Listening to Gordon Brown’s budget speech, as a technology business, the category that he believes holds the key to the UK’s economic future; I’m struck by how far he misses the point or simply prefers not to see it.
The Chancellor speaks extravagantly about the need for 14 million skilled graduates and cutting edge technologies but fails to recognise the problematical link between these and the education required to improve the skills base he predicts we will need by 2020. Throwing more money at the recruitment of 3,000 more science and maths teachers and free 'A' level education for all is good, but does not truly address the fundamental malaise in education that ten years of this government has failed to solve. The British workforce has declining productivity and our record in the generation of science graduates is dismal, it’s going backwards.
Not only does Britain need a skilled workforce for the future but it needs a flexible and competitive one as well and writing from the position of having built-up a successful company, The Research Group, from scratch, in the eighties and nineties, I can say with some confidence that the barriers to doing the same again today are too great, in the shape of a small mountain of employers legislation and associated red-tape. In other words, government is making it more difficult to create the entrepreneurial business environment that it tells us we need.
But here’s the bad news. 4p on a bottle of wine, 1p on beer, 9p on fags but at least the inheritance tax threshold is raised to £325,000 if you are thinking of shuffling off this year. Gordon Bdid not mention the fact that this Budget adds £5.5bn to Britain’s tax bill – already the highest ever – over three years. Of this £5.5bn, £4.8bn was not even contained in the Budget measures announced today.
If you have a “gas-guzzling car” you are going to wish you didn’t but there is a new low rate of road tax for fuel and emission efficient cars of £0.

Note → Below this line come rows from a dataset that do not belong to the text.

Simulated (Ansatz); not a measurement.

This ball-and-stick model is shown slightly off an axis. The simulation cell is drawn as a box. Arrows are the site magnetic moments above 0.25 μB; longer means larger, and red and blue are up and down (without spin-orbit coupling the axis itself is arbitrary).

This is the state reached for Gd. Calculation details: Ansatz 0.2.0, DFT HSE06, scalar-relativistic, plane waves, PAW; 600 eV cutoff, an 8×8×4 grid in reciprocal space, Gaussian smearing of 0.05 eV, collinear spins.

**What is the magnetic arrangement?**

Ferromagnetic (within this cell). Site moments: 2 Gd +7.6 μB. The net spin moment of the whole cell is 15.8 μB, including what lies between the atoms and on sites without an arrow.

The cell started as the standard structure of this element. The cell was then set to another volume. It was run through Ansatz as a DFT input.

So nothing that I can see that is unusually dramatic and no mention of the health service, which would be embarrasing but as I write, beyond a commitment to keep public spending high on a year by year basis, which would be fine, if we could see any true signs of a return on investment for what has been squandered over the last decade on the NHS, education, crime and everything else we’re all concerned about.
Oh, and a final piece of good news, VAT has been slashed on condoms - it's true - so we should all go out and celebrate!
At the next budget, I’m guessing that Gordon will be Prime Minister.